White House Pushes To Jump-Start Civil Rights-Era Cold Cases Board
The White House has announced its nominees for an oversight board that will take another look at unsolved murder cases of Black Americans during the civil rights era, long-awaited news more than two years after the commission was established.
The Civil Rights Cold Case Records Review Board, which was signed into law by former President Donald Trump in 2019 after receiving overwhelmingly bipartisan support in Congress, will review unsolved civil rights cases from the 1950s and 1960s. The board, proposed by several lawmakers, including Sens. Doug Jones (D-Ala.), Ted Cruz (R-Texas), and now-Vice President Kamala Harris, will have the ability to declassify and release government documents in an attempt to uncover why these cases remain unsolved.
But the board remained dormant under Trump, without any members, and has yet to do any work. Last June, Jones wrote a letter to Trump asking him to select members for the board, to no avail. The Biden administration hopes its efforts to appoint nominees will be successful.
“The White House hopes the Senate will quickly move these nominees,” a White House official told HuffPost.
The nominees are:
- Dr. Clayborne Carson, a scholar on the life of Dr. Martin Luther King Jr. and the movements that were inspired by the late civil rights activist. Carson was selected by Coretta Scott King to direct the Martin Luther King, Jr. Papers Project, a collection of King’s speeches, publications and more. Dr. Carson has taught at Stanford University since 1975.
- Gabrielle Dudley, an instruction archivist at the Stuart A. Rose Manuscript, Archives, and Rare Book Library at Emory University. Dudley earned her M.A. in Public History and Master of Library and Information Science degree with a concentration in Archival Studies and Preservation Management from the University of South Carolina.
- Henry Klibanoff, a veteran journalist who won a Pulitzer Prize in 2007 for his book “The Race Beat: The Press, the Civil Rights Struggle, and the Awakening of a Nation.” Klibanoff is the director of the Georgia Civil Rights Cold Cases Project at Atlanta’s Emory University.
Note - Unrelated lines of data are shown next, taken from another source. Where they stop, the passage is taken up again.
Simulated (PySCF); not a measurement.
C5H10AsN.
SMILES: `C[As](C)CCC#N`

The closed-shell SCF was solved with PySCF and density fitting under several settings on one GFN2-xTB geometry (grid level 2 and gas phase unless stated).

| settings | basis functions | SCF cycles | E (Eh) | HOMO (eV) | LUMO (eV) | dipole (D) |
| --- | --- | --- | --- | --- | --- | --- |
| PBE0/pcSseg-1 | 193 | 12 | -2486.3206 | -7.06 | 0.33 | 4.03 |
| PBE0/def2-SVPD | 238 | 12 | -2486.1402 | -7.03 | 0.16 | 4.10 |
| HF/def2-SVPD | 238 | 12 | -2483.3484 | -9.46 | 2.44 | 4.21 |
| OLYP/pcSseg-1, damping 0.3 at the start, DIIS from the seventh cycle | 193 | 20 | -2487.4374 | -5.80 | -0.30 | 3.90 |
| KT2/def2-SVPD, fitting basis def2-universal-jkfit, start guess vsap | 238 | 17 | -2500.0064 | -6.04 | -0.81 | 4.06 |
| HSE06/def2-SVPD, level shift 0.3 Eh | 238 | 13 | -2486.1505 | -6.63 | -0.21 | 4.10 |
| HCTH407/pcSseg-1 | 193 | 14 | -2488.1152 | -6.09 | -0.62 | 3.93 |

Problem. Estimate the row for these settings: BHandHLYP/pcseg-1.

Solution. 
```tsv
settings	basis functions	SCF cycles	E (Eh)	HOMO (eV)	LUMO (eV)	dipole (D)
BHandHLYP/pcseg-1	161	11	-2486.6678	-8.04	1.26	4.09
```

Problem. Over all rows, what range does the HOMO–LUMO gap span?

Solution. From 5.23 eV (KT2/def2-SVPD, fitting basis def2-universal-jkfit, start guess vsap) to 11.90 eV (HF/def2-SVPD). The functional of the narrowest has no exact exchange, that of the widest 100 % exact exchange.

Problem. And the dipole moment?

- Margaret Burnham, civil rights lawyer and former state court judge. Burnham, the first African American woman to serve in the Massachusetts judiciary, is currently a professor at Northeastern University School of Law. She is also the founder of the university’s Civil Rights and Restorative Justice Project, which seeks to document unsolved race-based killings in the Deep South between 1930 and 1970.